Revenue from the open source Linux operating system dipped in 2001 after two consecutive years of substantial growth, but is still on track to become a $280m market by 2006, according to the latest research from IDC.
According to the Framingham, Massachusetts-based market research company, worldwide revenue from Linux was down 5% in 2001 compared to the previous year. Despite that, revenue for the open source operating system is expected to grow at a compound annual growth rate of 28% for the next five years, from $80m in 2001 to $280 in 2006.
In terms of license shipments, Linux server operating system shipments in 2001 were flat compared to the previous year, while licenses for the client version of the operating system were up by almost 50%. These figures appear to put a damper on analyst assumptions that the server market is Linux's biggest opportunity to break the Microsoft and Unix enterprise operating system hegemony.

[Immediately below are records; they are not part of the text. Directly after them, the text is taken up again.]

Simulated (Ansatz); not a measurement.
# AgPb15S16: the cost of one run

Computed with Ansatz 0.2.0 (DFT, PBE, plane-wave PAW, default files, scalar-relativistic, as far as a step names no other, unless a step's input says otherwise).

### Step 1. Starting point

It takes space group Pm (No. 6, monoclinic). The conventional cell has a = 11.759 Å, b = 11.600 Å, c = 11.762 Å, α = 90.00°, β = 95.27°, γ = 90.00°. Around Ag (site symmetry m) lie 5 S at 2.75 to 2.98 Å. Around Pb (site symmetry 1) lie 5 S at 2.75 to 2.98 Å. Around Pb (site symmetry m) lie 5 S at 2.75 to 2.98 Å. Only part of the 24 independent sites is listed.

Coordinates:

However, the indications are that the growth in Linux as a client operating system can be attributed to Linux's strong showing in the Asia-Pacific market, which Microsoft does not have so much of a dominant position. According to IDC, the growth in client licenses was largely driven by the Asia-Pac region, which was responsible for 34% of all new Linux shipments, both client and server, during the year.
IDC singled out Red Hat Inc as the dominant player in the server operating system market worldwide, but also mentioned the strong client operating system performance of Beijing, China-based Red Flag Software Co and Curitiba, Brazil-based Conectiva SA.